The North Sea’s biggest oil producer has warned it will be forced to cut staff and investment as it claimed its profits were all but wiped out Rishi Sunak’s windfall tax.
Harbour Energy was hit with $2.4bn (£2bn) of taxes – including $1.5bn from the so-called Energy Profits Levy – on pre-tax profits of about the same figure, leaving it with a profit after tax of just $8m.
Revenues from gas nearly doubled to $2.3bn while crude oil income was up 27pc to $2.8bn as energy prices surged following Russia’s invasion of Ukraine.
However, it expects “significant” job cuts in Britain and is reviewing its UK operations. The company first warned in January that the windfall tax meant it would be forced to reduce staffing, which industry sources said at the time was expected to be in the hundreds. It employs around 1,500 in the UK.
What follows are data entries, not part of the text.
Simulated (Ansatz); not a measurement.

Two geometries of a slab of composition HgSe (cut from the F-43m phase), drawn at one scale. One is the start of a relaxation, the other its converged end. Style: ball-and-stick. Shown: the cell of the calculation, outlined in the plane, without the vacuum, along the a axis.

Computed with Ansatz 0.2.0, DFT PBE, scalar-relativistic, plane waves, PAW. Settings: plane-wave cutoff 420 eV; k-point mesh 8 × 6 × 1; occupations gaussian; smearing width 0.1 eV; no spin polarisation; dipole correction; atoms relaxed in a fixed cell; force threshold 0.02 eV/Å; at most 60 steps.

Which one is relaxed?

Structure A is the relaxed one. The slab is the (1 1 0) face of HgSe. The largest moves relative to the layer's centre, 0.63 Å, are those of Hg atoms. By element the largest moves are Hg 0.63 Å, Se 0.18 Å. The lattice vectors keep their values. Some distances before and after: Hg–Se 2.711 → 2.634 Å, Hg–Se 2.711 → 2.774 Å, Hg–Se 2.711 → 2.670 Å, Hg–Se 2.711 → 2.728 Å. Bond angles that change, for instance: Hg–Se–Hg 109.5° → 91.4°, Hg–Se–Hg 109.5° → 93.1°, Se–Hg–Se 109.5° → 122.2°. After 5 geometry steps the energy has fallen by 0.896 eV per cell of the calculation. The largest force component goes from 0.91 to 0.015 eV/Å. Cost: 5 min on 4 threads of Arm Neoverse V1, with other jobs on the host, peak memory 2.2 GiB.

The company, which pumped more than 200,000 barrels of oil and gas a day last year, has said it will target growth abroad.
Linda Cook, chief executive said: “The UK Energy Profits Levy, which applies irrespective of actual or realised commodity prices, has disproportionately impacted the UK-focused independent oil and gas companies that are critical for domestic energy security.
“For Harbour, the UK’s largest oil and gas producer, it has all but wiped out our profit for the year.
“This has driven us to reduce our UK investment and staffing levels.
“Given the fiscal instability and outlook for investment in the country, it has also reinforced our strategic goal to grow and diversify internationally.”
Despite its massive reduction in profits after tax, Harbour Energy announced on Thursday a new $200m (£169m) share buyback programme.
Added together with its $200m annual dividend policy, it brings total announced shareholder returns to $1bn (£840m) since December 2021.